From: C.E.Webb@lse.ac.uk
To: robert.stevens@ucl.ac.uk
CC: jneyers@uwo.ca
obligations@uwo.ca
Date: 14/01/2009 19:45:56 UTC
Subject: RE: ODG: Duties to the unborn

I don't think hypothetical people have rights.  But if you are to say that C's right correlates to D's duty (and if you mean it in the way Hohfeld meant it), you cannot say the duty exists prior to and independently of the right.  D can't owe a duty to C (not) to do X without C having a right that D (not) do X.  They are one and the same thing.


Charlie.



-----Original Message-----

From: Robert H Stevens [mailto:robert.stevens@ucl.ac.uk]
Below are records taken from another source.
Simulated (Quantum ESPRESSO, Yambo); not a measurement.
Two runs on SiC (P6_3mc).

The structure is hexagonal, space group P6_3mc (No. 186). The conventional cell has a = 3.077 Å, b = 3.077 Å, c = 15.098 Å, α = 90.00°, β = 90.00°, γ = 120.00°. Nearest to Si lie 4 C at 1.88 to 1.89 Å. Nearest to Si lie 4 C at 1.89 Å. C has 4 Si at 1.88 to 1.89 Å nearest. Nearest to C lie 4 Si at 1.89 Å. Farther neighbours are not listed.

Sent: Wed 1/14/2009 6:32 PM

To: Webb,CE

Cc: robert.stevens@ucl.ac.uk; jneyers@uwo.ca; obligations@uwo.ca

Subject: Re: ODG: Duties to the unborn

 


Charlie wrote


>

> I have no qualms with the conclusion that injuries resulting from

> actions occurring before a claimant's birth may be actionable.  However,

> I don't think it's so easy to say that such a claim arises from the

> breach of a duty owed to the claimant without also accepting that we can

> owe duties to - and rights can be held by - as yet unborn children

> (indeed even "unconceived" children if the baby food example is followed

> through).  Even if we were to say that the harm is only suffered upon

> birth, the conduct of the defendant to which such a duty would apply

> precedes this.  If there are no rights pre-birth, there can be no

> corresponding duties.

>


I don't accept that.


Say a babyfood manufacturer manufactures powdered baby milk on 1 February

2009. A baby is conceived on 1 March 2009 and born on 1 December. On 2

December she is given some of the milk, and is poisoned because the milk

was carelessly manufactured.


The earliest the child could be a right-holder is upon conception (the

latest is birth). The manufacturer's duty is owed to all those babies who

he could reasonably foresee would be injured. That the right-holder, and

indeed the right to which the duty correlates, did not exist at the time

of manufacture is neither here nor there. There is a wrong to the child on

2 December even though the relevant right did not exist at the time of the

negligent manufacture. The duty correlates to a future right, not a

current one, in this case.


I can't see how hypothetical people, who may never exist, can have current

rights today, although future persons will acquire rights which we are,

today, under a duty to respect. So, it is not meaningless to talk of the

"rights of future generations and our need to respect them", even though

those rights don't exist yet, and might not if there were a global

catastrophe. It is only the duty which exists today.


Jason wrote


"Aren't you really creating a right to bodily integrity in disguise

then? Isn't it simpler to recognize the right to bodily integrity from

conception."


I don't think it is the same as the right to bodily integrity, as I

explained. It might be simpler to say we acquired the right to bodily

safety upon conception, but the problem is that the caselaw seems to say

we don't. The unborn cannot sue, for example. So we need another

explanation. Unless you live in England.